Blurring the lines between real and the fake

from Lana Del Rey – National Anthem Lyrics on Rap Genius

Meaning

As one reads the stories of the hyper wealthy, especially in ‘crisis books’ such as those by Randall Lane, Michael Lewis, Janet Tavakloi, Yves Smith, Lawrence G McDonald, Henry Paulson, Phil Trupp, David Faber, Charles Gasparino, Gillian Tett, Greg Ferrell, William Cohan, Andy Kessler, Nicholas Maier, Leah McGrath-Goodman, Christine S Richard, and on and on, you see that in that world, perception is reality. There is a phrase, “fake it till you make it” that is used in high finance, that basically refers to the fact that if you appear ‘well spoken’ and have a nice suit (Armani is mentioned frequently) you can do anything… like convince people to put you in charge of huge sums of money, or like sell people millions of dollars of worthless financial products and get away with it.

Lane’s book has a very interesting expose on the ‘luxury industry’, pointing out that a lot of the luxury brands so popular with the hyper wealthy are actually of low quality, people simply buy them because they are expensive. He knows, because he constantly had to sell advertising space to the luxury companies in his luxury magazine.

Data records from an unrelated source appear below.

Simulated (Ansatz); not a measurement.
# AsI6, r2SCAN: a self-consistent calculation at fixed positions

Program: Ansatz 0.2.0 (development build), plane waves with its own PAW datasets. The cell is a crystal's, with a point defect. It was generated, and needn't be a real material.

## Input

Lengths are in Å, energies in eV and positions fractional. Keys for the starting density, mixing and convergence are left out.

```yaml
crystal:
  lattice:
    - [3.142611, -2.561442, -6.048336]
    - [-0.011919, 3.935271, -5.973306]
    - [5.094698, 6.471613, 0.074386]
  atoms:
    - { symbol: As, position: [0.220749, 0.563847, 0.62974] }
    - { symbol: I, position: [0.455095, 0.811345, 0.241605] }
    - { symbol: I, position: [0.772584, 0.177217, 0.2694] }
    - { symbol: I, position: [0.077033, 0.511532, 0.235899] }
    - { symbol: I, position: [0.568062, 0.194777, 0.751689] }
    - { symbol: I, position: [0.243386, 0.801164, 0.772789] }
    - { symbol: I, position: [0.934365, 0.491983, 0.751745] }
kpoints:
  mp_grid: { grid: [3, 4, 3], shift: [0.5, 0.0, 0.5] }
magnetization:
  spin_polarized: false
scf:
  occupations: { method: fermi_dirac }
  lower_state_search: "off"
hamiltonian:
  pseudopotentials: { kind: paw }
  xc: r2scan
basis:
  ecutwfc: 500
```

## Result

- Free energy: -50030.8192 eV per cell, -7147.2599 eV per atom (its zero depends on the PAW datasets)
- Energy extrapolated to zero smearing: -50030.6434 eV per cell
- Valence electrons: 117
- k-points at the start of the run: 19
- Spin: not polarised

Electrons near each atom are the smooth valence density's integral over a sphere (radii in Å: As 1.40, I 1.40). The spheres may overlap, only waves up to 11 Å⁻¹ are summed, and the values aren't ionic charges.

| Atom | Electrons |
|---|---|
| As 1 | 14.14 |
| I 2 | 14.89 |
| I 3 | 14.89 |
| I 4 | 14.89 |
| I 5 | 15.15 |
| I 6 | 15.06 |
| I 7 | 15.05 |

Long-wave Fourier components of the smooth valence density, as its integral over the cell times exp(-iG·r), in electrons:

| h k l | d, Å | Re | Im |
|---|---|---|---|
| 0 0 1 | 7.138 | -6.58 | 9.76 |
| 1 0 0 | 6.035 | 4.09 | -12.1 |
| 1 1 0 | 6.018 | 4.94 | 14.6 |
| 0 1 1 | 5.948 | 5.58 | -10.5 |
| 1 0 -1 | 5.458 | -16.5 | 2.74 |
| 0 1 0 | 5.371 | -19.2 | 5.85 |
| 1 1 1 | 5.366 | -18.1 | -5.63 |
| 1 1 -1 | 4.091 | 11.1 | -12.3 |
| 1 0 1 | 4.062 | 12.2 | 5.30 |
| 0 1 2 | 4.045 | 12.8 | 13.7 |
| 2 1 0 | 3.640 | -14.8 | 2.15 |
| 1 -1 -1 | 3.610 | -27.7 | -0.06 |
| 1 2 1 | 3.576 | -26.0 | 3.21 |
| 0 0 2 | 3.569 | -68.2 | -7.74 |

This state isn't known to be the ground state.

There is also never ending battle between the fake and the real wen it comes to the titans of high finance and the media. Many financial empires are built only on confidence. Books about the Bear Stearns or Lehman collapse will give insight here. They both relied on borrowing billions of dollars every day, then paying back that money the next day, (overnight repo). A loss of confidence would mean that borrowers would stop lending to them, which would make the company bankrupt in a single day (which is what basically happened). Again, perception is reality. A single phrase or single sentence in a news report can cause millions and millions of dollars to disappear, and a piece of gossip tunneling through the phone banks of the hedge funds and backrooms of wall street can destroy entire companies.

In that world, the real and the fake are one and the same. I know some people think ‘oh but finance is not real business, like an airline or computer company or oil company’, and yet the fortune 500 companies have an intimate relationship with the big banks, relying on them for their initial existence (IPO) and for many other things as time goes on (debt refinancing, mergers, offshore accounts, tax avoidance, etc). In fact the ‘credit derivatives’ at the heart of the 2008 crash were originally created in the 1990s in a deal between Exxon (the oil company) and JP Morgan, to deal with the financial problems caused by the Exxon Valdez disaster. This lead directly to trillions of dollars of products that nobody was sure if they were based on anything real or not. They were on the books but nobody knew the actual value.

This carries over into personal relationships. Strippers, prostitution, and drugs feature in most of the insider accounts of the world of high finance… each of which involve the conflict between a fantasy and reality, and the blurring of lines between one and the other. Real emotions get swapped in and out with fake ones until the point where the pretender cannot remember which is real and which is fake.

In a personal relationship, there are the same dynamics. What is the real part of a relationship and what is the fake part? What is real love and what is faked?

Since she is involved with a hyper rich guy, and they do hyper rich people things together, she is running into these issues.

Although in reality, any social status can run into the blurring of fantasy and reality. But when you are hyper wealthy it seems to be at ones fingertips.

With how much the American wealth and glamour is revered to the US population, she follows all the abused and central actions and emotions that the lifestyle draws on with a note that putting such things into tempestuous combination risks confusing the superficial and materialistic culture with the heartfelt truths that she knew before the relationship with the wealthy man and his lifestyle.

She names several superficial activities that wind down into sad and dark themes of human emotion that exist regardless of the superficial.

As a consequence of living this superficial and materialistic lifestyle, it has become difficult to distinguish what is real, and what is fake.
In this instance it is [probably] about loving a person and loving what they have to offer (wealth).